Rotation to Align with z-Axis¶

Rheedium constructs a rotation matrix \(\mathbf{R}\) such that:

\[ \mathbf{R} \cdot \mathbf{n} = |\mathbf{n}| \hat{\mathbf{z}} \]

All atomic positions are then transformed:

\[ \mathbf{r}' = \mathbf{R} \cdot \mathbf{r} \]

Implementation¶

from rheedium.ucell import build_surface_slab

# Create a (001) surface slab
slab_001 = build_surface_slab(
    crystal=bulk_crystal,
    orientation=[0, 0, 1],  # (001) surface
    depth=20.0,             # Slab thickness in Å
    vacuum=10.0,            # Vacuum spacing in Å
)

# Create a (110) surface slab
slab_110 = build_surface_slab(
    crystal=bulk_crystal,
    orientation=[1, 1, 0],  # (110) surface
    depth=20.0,
)

SlicedCrystal Structure¶

The result is a SlicedCrystal PyTree:

@register_pytree_node_class
class SlicedCrystal(NamedTuple):
    cart_positions: Float[Array, "N 4"]  # Rotated Cartesian coords + Z
    cell_lengths: Float[Array, "3"]       # Supercell dimensions
    cell_angles: Float[Array, "3"]        # Typically [90, 90, 90]
    orientation: Int[Array, "3"]          # [h, k, l] of surface
    depth: float                          # Slab thickness (Å)
    x_extent: float                       # Lateral size in x (Å)
    y_extent: float                       # Lateral size in y (Å)

Atom Scraping by Depth¶

For RHEED, only atoms near the surface contribute to scattering:

from rheedium.ucell import atom_scraper

# Keep only atoms within 30 Å of the surface
surface_atoms = atom_scraper(
    crystal=slab,
    thickness=30.0,  # Å from top surface
)

This reduces computation by excluding deeply buried atoms.

Lattice Systems¶

Seven Crystal Systems¶

System	Constraints	Example
Cubic	\(a = b = c\), \(\alpha = \beta = \gamma = 90°\)	NaCl, MgO
Tetragonal	\(a = b \neq c\), all angles 90°	SrTiO₃, rutile
Orthorhombic	\(a \neq b \neq c\), all angles 90°	Olivine
Hexagonal	\(a = b \neq c\), \(\gamma = 120°\), others 90°	Graphite, ZnO
Trigonal	\(a = b = c\), \(\alpha = \beta = \gamma \neq 90°\)	Quartz
Monoclinic	\(\alpha = \gamma = 90°\), \(\beta \neq 90°\)	Gypsum
Triclinic	No constraints	Feldspar

Convenience Functions¶

from rheedium.ucell import (
    cubic_cell,
    tetragonal_cell,
    hexagonal_cell,
)

# Quick cubic cell
lattice = cubic_cell(a=4.21)

# Tetragonal cell
lattice = tetragonal_cell(a=3.905, c=3.905)

# Hexagonal cell
lattice = hexagonal_cell(a=3.0, c=5.0)

Coordinate Wrapping¶

Fractional coordinates should be in [0, 1) for proper periodicity:

from rheedium.ucell import wrap_to_unit_cell

# Wrap fractional coordinates to [0, 1)
wrapped = wrap_to_unit_cell(frac_positions)
# Uses modulo operation: wrapped = frac_positions % 1.0

This is automatically applied during symmetry expansion and supercell generation.

Volume and Density¶

Unit Cell Volume¶

\[ V = |\mathbf{a} \cdot (\mathbf{b} \times \mathbf{c})| \]

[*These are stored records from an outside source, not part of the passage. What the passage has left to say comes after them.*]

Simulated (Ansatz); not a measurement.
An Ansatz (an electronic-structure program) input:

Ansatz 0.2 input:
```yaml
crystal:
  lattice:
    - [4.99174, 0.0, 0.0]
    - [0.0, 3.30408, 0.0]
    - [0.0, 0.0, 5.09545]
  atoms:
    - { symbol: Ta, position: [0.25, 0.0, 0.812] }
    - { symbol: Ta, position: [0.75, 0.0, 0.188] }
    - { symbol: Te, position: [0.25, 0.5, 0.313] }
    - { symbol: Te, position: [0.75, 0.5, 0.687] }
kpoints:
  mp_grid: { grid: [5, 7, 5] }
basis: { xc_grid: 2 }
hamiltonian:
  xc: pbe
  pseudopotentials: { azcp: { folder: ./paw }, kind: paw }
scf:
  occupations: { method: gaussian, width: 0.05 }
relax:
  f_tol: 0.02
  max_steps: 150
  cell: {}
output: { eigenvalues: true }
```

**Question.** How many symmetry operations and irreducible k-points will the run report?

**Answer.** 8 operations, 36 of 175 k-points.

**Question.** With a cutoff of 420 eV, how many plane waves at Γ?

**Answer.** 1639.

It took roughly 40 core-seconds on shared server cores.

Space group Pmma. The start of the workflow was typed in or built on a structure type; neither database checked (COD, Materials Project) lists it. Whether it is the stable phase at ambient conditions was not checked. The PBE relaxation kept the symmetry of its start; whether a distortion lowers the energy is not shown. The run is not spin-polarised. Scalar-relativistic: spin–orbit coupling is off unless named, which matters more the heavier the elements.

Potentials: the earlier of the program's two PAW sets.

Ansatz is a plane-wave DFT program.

from rheedium.ucell import cell_volume

vol = cell_volume(lattice)  # Å³

Density Calculation¶

\[ \rho = \frac{\sum_j M_j}{V \cdot N_A} \]

where \(M_j\) is atomic mass and \(N_A\) is Avogadro’s number.

Workflow: Bulk to Surface Simulation¶

┌─────────────────────────────────────────────────────────────────┐
│                     1. LOAD BULK CRYSTAL                         │
├─────────────────────────────────────────────────────────────────┤
│  crystal = parse_cif("bulk.cif")                                │
│  • Cell parameters: a, b, c, α, β, γ                            │
│  • Atomic positions: frac_positions, cart_positions             │
└───────────────────────────────────┬─────────────────────────────┘
                                    │
                                    ▼
┌─────────────────────────────────────────────────────────────────┐
│                  2. BUILD SURFACE SLAB                           │
├─────────────────────────────────────────────────────────────────┤
│  slab = build_surface_slab(                                     │
│      crystal,                                                   │
│      orientation=[0, 0, 1],  # (001) surface                    │
│      depth=50.0,             # 50 Å thick                       │
│  )                                                              │
│  • Rotate to align [001] with z-axis                            │
│  • Create supercell for in-plane periodicity                    │
└───────────────────────────────────┬─────────────────────────────┘
                                    │
                                    ▼
┌─────────────────────────────────────────────────────────────────┐
│                  3. GENERATE RECIPROCAL SPACE                    │
├─────────────────────────────────────────────────────────────────┤
│  recip = reciprocal_lattice_vectors(slab.cell_vectors)          │
│  hkl, g_vectors = generate_reciprocal_points(recip, ...)        │
│  • Reciprocal lattice for diffraction geometry                  │
└───────────────────────────────────┬─────────────────────────────┘
                                    │
                                    ▼
┌─────────────────────────────────────────────────────────────────┐
│                    4. RHEED SIMULATION                           │
├─────────────────────────────────────────────────────────────────┤
│  ewald = build_ewald_data(slab, voltage_kv=15.0, ...)           │
│  pattern = kinematic_spot_simulator(slab, ewald, theta=2.0)     │
└─────────────────────────────────────────────────────────────────┘

Key Source Files¶

ucell/unitcell.py - Lattice construction, reciprocal space
ucell/helper.py - Supercells, surface slabs, atom scraping
types/rheed_types.py - SlicedCrystal definition